Much has been made of the risks to privacy by incorporating the “free” services that the giant social media companies offer onto a webpage; the services are generally free because the website will now be plugged into the internet-spanning personalized ad tracking networks of those companies. Even seemingly innocuous tools can cause data privacy problems, as a company out of Germany has found out. The company has been ordered to pay a small GDPR fine due to its use of a font hosted by Google Fonts, which reportedly leaked the IP addresses of visitors to its website to Google without any disclosure to the customer.
GDPR fine provides warning for those using free web-based tools
“If the product is free, you are the product.” Some variation of this popular quote has been around since at least the 1970s, but it enjoyed a predictable resurgence in the age of social media and targeted advertising.
As the case of this unnamed German company illustrates, even the smallest “freebies” on the internet may be a surreptitious tracking and data harvesting tool. The issue in this case is with Google Fonts, a library of over 1,000 fonts that can be embedded in web pages and Android apps via an API (and used by some 50 million websites around the world). The service is free to use, but “phones home” to Google with certain information about site visitors when fonts are fetched from its servers.
The site was only fined €100 (about $110) by the Landgericht München’s third civil chamber in Munich, as it appears the IP address was the only item leaked in the one complaint received by the German data protection authority. The EU’s General Data Protection Regulation (GDPR) requires that any collection of sensitive categories of personal information, including IP addresses, only be done with the awareness and consent of the site visitor. Websites must also have a documented reason for collecting each of these types of information.

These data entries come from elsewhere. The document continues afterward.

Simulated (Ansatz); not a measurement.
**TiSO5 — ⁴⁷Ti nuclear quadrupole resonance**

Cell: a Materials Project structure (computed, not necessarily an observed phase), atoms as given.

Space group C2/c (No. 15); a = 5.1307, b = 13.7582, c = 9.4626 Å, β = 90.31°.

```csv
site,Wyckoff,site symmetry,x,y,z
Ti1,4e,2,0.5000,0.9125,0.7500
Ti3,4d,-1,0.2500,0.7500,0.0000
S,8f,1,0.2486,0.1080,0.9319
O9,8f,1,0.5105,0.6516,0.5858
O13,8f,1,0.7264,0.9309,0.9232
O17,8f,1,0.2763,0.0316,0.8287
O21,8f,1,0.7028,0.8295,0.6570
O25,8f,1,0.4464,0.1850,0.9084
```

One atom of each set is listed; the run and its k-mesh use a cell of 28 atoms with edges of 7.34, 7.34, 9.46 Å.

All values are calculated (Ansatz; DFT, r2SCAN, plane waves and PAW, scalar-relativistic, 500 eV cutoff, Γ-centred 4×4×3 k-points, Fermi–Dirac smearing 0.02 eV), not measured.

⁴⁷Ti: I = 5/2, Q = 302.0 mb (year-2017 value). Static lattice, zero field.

The GDPR fines could be much harsher going forward if the site does not fix the violation, however. The court also ruled that the site could be fined as much as €250,000 for each future violation involving Google Fonts, along with the possibility of six months in prison.
Google Fonts flap reinforces that IP addresses are personal information
The leaking of IP addresses is subject to GDPR fines as they can at least theoretically be traced to an individual user, even if they are dynamic (as was the case here).
If the site was collecting personal information, it would usually deploy a banner informing visitors of what is being gathered and collecting their consent. If Google Fonts is the only issue, there is a much simpler fix; Google allows websites to self-host the font collection, removing the need to communicate with remote servers (and potentially pass personal information that could be subject to GDPR fines).
The ruling also determined that a need for free fonts for operation of the site cannot be invoked as a defense against GDPR fines, given that the Google Fonts self-hosting option exists. This concept would likely translate to other free services of a similar nature. Two other recent rulings also addressed this use of embedded third-party services that may be collecting personal data even if the website operator is not aware of the full scope of it; Austria’s data protection authority ruled in January that the use of Google Analytics could constitute a GDPR violation, and a December ruling determined than an Akamai cookie management tool was also sharing IP addresses without user consent.
The issue with IP addresses specifically may also be one that is unique to the larger social media companies and advertising networks, as part of the concern of Google Fonts passing an IP address in isolation is that it could be going into the larger Google ecosystem that collects all sorts of other personal information from other sources. The similar cases that involved GDPR fines for embedding of free services were all something run by a tech giant with a significant advertising presence.
Another issue with the tech giants, those largely based in the United States and doing the bulk of their data processing there, is that the Schrems II ruling put special new requirements on personal data transfers out of the EU. GDPR fines are now much easier to rack up once data begins crossing out of the region.
Sites must also be prepared to do their own due diligence on these services. As Security Boulevard notes, Google’s “About” page for Google Fonts makes no mention of its collection of potentially sensitive personal information. And some of the language, such as calling the collection “open source,” could mislead users into believing that the fonts are being offered “free as in beer” to anyone who wants to use them without strings attached.